The Model Office Blog

The Consumer Duty Final Rules and your data

[fa icon="calendar"] Jul 27, 2022 9:35:47 AM / by Chris Davies

So, the final rules are here and not much has really changed other than the implementation period has been extended slight for live business to July 31st, 2023, and closed book business has until 31st July 2024. Plus (wait for it) firms need to be up and running on their implementation by October ’22! Although any extension is welcome, it’s not long enough in my opinion given the ramifications this all-encompassing regulatory directive brings. Think Operational Resilience which has an implementation and transitional period totalling four years!

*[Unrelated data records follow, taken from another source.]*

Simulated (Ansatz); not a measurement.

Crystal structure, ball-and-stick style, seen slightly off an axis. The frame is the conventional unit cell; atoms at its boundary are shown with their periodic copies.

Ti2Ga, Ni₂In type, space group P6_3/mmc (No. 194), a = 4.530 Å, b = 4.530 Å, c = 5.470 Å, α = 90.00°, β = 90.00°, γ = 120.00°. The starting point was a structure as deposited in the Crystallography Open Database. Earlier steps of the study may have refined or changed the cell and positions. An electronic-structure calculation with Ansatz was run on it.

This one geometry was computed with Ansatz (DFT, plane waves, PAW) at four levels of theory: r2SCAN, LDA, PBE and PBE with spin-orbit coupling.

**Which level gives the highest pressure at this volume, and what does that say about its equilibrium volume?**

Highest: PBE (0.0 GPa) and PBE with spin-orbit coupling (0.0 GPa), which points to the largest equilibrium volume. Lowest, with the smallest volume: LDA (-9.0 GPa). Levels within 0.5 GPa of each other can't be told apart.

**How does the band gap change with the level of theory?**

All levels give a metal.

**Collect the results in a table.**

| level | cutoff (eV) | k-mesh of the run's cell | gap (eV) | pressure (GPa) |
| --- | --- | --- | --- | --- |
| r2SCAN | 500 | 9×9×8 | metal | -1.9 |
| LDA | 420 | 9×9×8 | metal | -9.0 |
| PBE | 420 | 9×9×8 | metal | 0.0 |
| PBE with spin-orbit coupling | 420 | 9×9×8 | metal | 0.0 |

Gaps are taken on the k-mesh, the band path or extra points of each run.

In their Policy Statement PS22/9, The FCA painstakingly go into great detail on what their consumer duty actually means when applied to firms’ daily practices. This is actually helpful and provides a framework that firms can work with to assess their products and services, client engagement strategies and make the relevant changes to ensure they stand the best possible chance of complying come this time next year. I say the best possible chance, because there are so many variables and interactions with existing rules that need to be taken into account.

What is good is yet again the FCA have issued a separate policy guidance with good outcome examples, in particular culture and governance is given prominence with the FCA outlaying key questions firms should be asking themselves over the next year. In essence, firms now need to become research houses to assess their client engagement and associated culture, something Model Office heat mapped dashboard do in benchmarking firms against regulations. Indeed MO is now locked and loaded for the consumer duty, so all firms using our RegTech will gain all the information they require and build an audit trail evidencing their implementation and compliance.

The FCA make pains to emphasise the importance of the cross-cutting rules and how certain tests can help firms bring objectivity to reasonableness, god faith and foreseeable harm such as;

  • Assessing the nature of product or service offered
  • Knowing characteristics of retail customers (vulnerable/financial capability)
  • Knowing firms’ role(s) in products/services including their distribution chain
  • Applying the same standards and capabilities to delivering good customer outcomes as they are to generating sales and revenue

Given the far-reaching effects of this new Duty, the FCA make it very clear it is now a firm’s board duty to oversee and implement the regulations correctly. Thus firms should understand the changes to (Duty of Responsibility, board consumer duty champion (ideally a NED and consumer duty 'culture carrier') individual conduct rule 6 scope of job duties) and revisit the conduct rules under the Senior Managers and Certification Regime (SM&CR).  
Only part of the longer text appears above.